Streaming Spotlight: Luxembourg’s Bid for European Data Gateway
As its own government admits, Luxem-bourg may not be the first country that information communications and ebusiness organisations think about when establishing or consolidating a presence in Western Europe.
That said, Luxembourg has made great strides over the last 5 years in building a world-class technology infrastructure; attracting companies such as Amazon, Skype, voipGATE, Millicom International Cellular, PayPal, Rakuten (a Japanese online retailer); and eBay to base European operations there.
The country is known primarily for being tiny (just 2,586 square kilometres), having a high standard of living, and providing a services-led safe haven for many banks and financial institutions.
Arguably, there is more to it than that—certainly, that’s the message which the country’s government is keen to project. Its population of about half a million enjoys the world’s third-highest GDP per capita, and (by virtue of bordering Belgium, France, and Germany) is multilingual. High-speed cable is available to more than 90% of homes, and unemployment is low.
Like Switzerland, Luxembourg has long traded on its political neutrality and economic freedom as well as its geographic location; most major European capitals can be reached by air in an hour or less.
Both its value-added tax and effective corporate tax rate are among the lowest in Europe, and its intellectual property (IP) tax policy, instituted in 2008, offers significant tax benefits for IP created in Luxembourg or acquired by a resident company. Revenues generated from the use of licensing of software copyright, patents, or trademark may benefit from an 80% exemption, resulting in a corporate tax rate of just 6% on qualifying net IP income.
The focus has been on blue chip companies, hoping that they will attract others. “It greatly helps to have a pro-business government that is small enough to be responsive to our needs and one which understands the way the internet is transforming traditional industries,” says Brent Bellm, CEO of PayPal Europe.
The country seeks to capitalise on its reputation as a safe and stable environment by billing itself as the European gateway for information and communications technologies (ICT). This builds on the infrastructure necessary to ensure the swift, secure exchange of financial data.

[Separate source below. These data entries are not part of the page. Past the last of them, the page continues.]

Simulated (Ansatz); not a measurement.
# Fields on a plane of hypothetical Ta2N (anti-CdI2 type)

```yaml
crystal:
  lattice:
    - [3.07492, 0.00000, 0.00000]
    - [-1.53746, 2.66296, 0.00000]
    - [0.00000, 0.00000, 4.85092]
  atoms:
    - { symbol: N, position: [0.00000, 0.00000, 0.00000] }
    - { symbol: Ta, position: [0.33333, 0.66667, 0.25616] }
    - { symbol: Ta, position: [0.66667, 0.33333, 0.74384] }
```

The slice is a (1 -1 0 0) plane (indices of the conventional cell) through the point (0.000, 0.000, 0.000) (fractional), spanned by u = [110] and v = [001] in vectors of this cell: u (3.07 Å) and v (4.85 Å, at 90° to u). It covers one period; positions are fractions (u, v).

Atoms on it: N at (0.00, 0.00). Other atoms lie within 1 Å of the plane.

“Luxembourg has a history of innovation in media,” says Tom Kettels, senior ICT advisor of the Luxembourg Ministry of State. “In the 1930s, Compagnie Luxembourgeoise de Radiodiffusion (now the pan-European media giant Radio Télévision Luxembourg [RTL]) first went to air. The first private TV stations in Europe launched here in the 1950s, and in the 1980s
we became home to world-leading satellite services company SES.”
In 1985, the government agreed on rights for the use of orbital slots for satellite transmission and awarded a commercial franchise to SES ASTRA, which maintains its European uplink hub in the country.